Kmers.jl icon indicating copy to clipboard operation
Kmers.jl copied to clipboard

Should EveryKmer and SpacedKmers be merged?

Open TransGirlCodes opened this issue 3 years ago • 4 comments

I think there could be an argument to merge them into one iterator. We may need to benchmark, but, The current iteration implementation for EveryKmer when the kmer-longseq alphabets match is:

@inline function Base.iterate(it::EveryKmer{Kmer{A,K,N},LongSequence{A}}, state) where {A,K,N}
    i, fwkmer = state
    i += 1
    if i > it.stop
        return nothing
    else
        bps = BioSequences.bits_per_symbol(A()) # Based on type info, should constant fold.
        bits = UInt64(BioSequences.extract_encoded_element(it.seq, i))
        kmer = leftshift_carry(fwkmer, bps, bits)
        pos = i - K + 1
        return (pos, Kmer{A,K,N}(kmer)), (i, kmer)
    end
end

For SpacedKmers

it is:

@inline function Base.iterate(it::SpacedKmers{Kmer{A,K,N},LongSequence{A}}, state) where {A,K,N}
    i, kmer = state
    filled = it.filled
    i += it.increment
    
    for _ in filled:K-1
        if i > it.stop
            return nothing
        else
            bps = BioSequences.bits_per_symbol(A()) # Based on type info, should constant fold.
            bits = UInt64(BioSequences.extract_encoded_element(it.seq, i))
            kmer = leftshift_carry(kmer, bps, bits)
            i += 1
        end
    end
    pos = i - K + 1
    return (pos, Kmer{A,K,N}(kmer)), (i, kmer)
end

These are almost identical, and indeed for the case where step were allowed to be 1, the outer for loop would do one pass, as filled would be K-1.

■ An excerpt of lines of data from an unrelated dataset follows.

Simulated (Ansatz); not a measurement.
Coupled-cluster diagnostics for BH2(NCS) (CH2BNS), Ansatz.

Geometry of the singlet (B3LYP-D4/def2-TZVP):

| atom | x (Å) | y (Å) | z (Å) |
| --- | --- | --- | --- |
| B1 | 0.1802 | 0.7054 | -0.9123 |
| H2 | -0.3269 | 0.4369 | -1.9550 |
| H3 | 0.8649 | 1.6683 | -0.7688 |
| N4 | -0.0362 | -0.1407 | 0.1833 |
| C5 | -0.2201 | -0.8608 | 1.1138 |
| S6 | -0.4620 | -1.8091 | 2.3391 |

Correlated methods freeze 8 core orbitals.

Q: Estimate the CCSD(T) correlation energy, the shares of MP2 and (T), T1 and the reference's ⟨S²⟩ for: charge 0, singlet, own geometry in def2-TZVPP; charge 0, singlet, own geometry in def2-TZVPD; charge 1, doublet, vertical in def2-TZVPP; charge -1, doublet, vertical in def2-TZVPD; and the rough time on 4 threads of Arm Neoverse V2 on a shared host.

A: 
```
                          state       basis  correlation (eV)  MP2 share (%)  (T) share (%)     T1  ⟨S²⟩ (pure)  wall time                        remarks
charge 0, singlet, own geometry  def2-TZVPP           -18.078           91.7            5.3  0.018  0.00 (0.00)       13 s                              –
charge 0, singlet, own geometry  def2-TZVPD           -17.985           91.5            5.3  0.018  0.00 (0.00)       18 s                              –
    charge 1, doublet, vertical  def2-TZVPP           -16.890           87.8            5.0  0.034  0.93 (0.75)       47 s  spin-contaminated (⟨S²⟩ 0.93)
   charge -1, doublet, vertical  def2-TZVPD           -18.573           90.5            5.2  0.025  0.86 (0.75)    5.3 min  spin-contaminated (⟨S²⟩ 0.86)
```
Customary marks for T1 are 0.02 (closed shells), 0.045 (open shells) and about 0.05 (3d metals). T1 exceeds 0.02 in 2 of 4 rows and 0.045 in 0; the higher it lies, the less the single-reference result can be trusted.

This would slash the code and number of types in half.

TransGirlCodes avatar Jun 08 '22 15:06 TransGirlCodes

I think having EveryKmer with an optional space argument or something (that just defaults to 1) would be fine :shrug: . I'm all for simplifying

kescobo avatar Jun 08 '22 15:06 kescobo

It's just occurred to me in the Refactor of SpacedKmers the code above has a minor bug I need to fix.

TransGirlCodes avatar Jun 09 '22 10:06 TransGirlCodes

I'll have to benchmark to make sure that in practical uses there isn't some hidden performance benefit to using EveryKmer, like simpler iteration methods being easier to optimise.

TransGirlCodes avatar Jun 09 '22 11:06 TransGirlCodes

I'm sceptical you can make the SpacedKmerIterator be as optimal as the EveryKmerIterator, but maybe you can. If you can, then it's a clear complexity reduction which is nice and you should go for it.

What is the proposed interface? Still have EveryKmerIterator, just have it alias SpacedKmer with a space of 1? That sounds good. We can even add a docstring saying that the type is not guaranteed to be aliased in the future and may become its own type.

jakobnissen avatar Jun 15 '22 07:06 jakobnissen